Question 10 Review Exercise 3

Solutions of Question 10 of Review Exercise 3 of Unit 03: Vectors. This is unit of A Textbook of Mathematics for Grade XI is published by Khyber Pakhtunkhwa Textbook Board (KPTB or KPTBB) Peshawar, Pakistan.

Prove that in any triangle $A B C$ that $|\vec{a}|^2=|\vec{b}|^2+|\vec{c}|^2 -2|\vec{b}|| \vec{c}| \cos A$.

Let considering a triangle $A B C$ as shown in figure,

whose sides are represented by $\vec{a}, \vec{b}$ and $\vec{c}$.

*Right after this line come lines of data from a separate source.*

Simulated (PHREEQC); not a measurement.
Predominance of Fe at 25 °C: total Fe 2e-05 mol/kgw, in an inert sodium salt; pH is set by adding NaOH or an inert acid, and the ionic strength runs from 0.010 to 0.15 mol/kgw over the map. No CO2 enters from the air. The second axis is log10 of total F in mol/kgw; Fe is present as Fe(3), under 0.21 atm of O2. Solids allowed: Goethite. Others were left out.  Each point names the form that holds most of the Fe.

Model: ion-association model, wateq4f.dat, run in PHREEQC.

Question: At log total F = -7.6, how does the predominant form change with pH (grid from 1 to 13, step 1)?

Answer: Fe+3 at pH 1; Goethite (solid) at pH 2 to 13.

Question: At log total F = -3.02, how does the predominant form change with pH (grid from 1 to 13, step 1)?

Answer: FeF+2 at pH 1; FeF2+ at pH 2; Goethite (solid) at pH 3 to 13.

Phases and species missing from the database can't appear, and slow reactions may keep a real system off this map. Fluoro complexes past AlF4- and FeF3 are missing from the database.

By head to tail rule. we get $$\begin{align} \vec{b}&=\vec{a}+\vec{c} \\ \Rightarrow \vec{a}&=\vec{b}-\vec{c} \\ \Rightarrow \vec{a} \cdot \vec{a}&=(\vec{b}-\vec{c}) \cdot(\vec{b}-\vec{c}) \\ \Rightarrow|\vec{a}|^2&=\vec{b} \cdot \vec{b}-\vec{b} \cdot \vec{c}-\vec{c} \cdot \vec{b}+\vec{c} \cdot \vec{c} \\ \Rightarrow|\vec{a}|^2&=|\vec{b}|^2+|\vec{c}|^2-2 \vec{b} \cdot \vec{c} \\ \Rightarrow |\vec{a}|^2=|\vec{b}|^2+|\vec{c}|^2 - 2|\vec{b}||\vec{c}| \cos A .\end{align}$$

Prove that in any triangle $A B C$ that $| \vec{a}|= |\vec{b}| \cos C+| \vec{c}| \cos B$

Let consider three vectors $\vec{a}, \vec{b}$ and $\vec{c}$ are represented respectively in order by sides $B C, C A$ and $AB$ of $\triangle A B C$.
So,we know that
$$\overrightarrow{A B}+\overrightarrow{B C}+\overrightarrow{C A}=\vec{O}$$ $$\Rightarrow \vec{a}+\vec{b}+ \vec{c}=\overrightarrow{0} .$$ Taking dot product with $\vec{a}$, we get
$$\begin{align}\vec{a} \cdot(\vec{a}+\vec{b}+\vec{c})&=0\\ \vec{a}\cdot\vec{a}+\vec{a}\vec{b}+\vec{a}\vec{c}&=0\\ |\vec{a}||\vec{a}|+|\vec{a}||\vec{b}|cos(\pi-C)+|\vec{a}||\vec{c}|cos(\pi-B)&=0\\ |\vec{a}||\vec{a}|-|\vec{a}||\vec{b}|cosC-|\vec{a}||\vec{c}|cosB&=0\\ |\vec{a}|=|\vec{b}|cosC+|\vec{c}|cosB&\end{align}$$ Which is the reguired result.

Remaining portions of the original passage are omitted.